[Imports] Importing Kerala, India road network from Facebook's ML generated data

Thu Aug 30 09:51:05 UTC 2018

On Wednesday 29 August 2018, Blake Girardot wrote:
> Greetings,
>
> An import specific wiki page has been created for this import:
>
> https://wiki.openstreetmap.org/wiki/Kerala_Road_Import
>

Ok, that looks much better already.  Based on that here my review.

The data files are from August 21 and contain the conflation with OSM 
data which raises the question i already hinted at - you will likely 
have significant problems with editing conflicts.  This applies to both 
hard conflicts you need to resolve and semantic incompatibilities - if 
for example buildings have been added in the meantime which happen to 
intersect some of the roads to be imported.
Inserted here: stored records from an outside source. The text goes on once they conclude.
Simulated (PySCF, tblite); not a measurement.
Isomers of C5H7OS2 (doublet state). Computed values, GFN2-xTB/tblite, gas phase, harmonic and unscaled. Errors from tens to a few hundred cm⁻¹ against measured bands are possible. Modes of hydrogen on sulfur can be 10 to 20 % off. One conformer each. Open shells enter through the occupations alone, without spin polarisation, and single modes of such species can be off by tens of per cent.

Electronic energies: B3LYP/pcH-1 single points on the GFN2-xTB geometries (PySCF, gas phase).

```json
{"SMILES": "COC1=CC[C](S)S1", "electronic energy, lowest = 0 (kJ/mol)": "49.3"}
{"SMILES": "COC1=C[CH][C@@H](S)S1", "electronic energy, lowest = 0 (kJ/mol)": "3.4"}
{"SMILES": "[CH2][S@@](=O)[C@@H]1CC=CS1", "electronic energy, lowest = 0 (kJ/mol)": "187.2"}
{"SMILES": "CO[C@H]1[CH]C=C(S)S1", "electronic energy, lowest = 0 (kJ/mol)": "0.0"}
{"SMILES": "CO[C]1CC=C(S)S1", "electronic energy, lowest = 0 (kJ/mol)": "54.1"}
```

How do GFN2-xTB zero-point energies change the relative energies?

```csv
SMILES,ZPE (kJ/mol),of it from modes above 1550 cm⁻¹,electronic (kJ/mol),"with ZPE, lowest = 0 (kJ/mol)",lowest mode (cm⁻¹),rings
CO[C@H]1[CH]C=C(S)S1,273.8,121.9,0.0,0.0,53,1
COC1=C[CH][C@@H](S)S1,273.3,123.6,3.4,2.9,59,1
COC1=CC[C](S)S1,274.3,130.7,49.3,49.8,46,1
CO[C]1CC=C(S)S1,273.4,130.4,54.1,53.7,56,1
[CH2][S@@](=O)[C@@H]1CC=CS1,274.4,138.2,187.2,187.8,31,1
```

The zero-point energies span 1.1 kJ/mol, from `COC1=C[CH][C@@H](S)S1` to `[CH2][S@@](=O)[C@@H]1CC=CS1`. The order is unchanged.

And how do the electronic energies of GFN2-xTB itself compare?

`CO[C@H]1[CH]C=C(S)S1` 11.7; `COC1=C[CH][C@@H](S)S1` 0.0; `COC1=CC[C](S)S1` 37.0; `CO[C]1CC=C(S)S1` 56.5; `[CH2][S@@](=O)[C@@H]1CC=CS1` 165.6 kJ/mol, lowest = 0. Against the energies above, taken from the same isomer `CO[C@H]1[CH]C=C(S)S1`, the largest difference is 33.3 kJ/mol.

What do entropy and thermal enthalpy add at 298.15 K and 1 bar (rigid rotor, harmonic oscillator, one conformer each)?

Looking over the data it seems that the number of roads to be added is 
relatively small compared to the number of roads that already exists in 
most parts (which is a good thing obviously).  Where roads are added 
and where not looks arbitrary in a lot of cases when looking at 
satellite images - there is no visible reason in many cases why a 
certain road is in the data and a nearby much more prominent road is 
not.  This is not bad per se, just curious.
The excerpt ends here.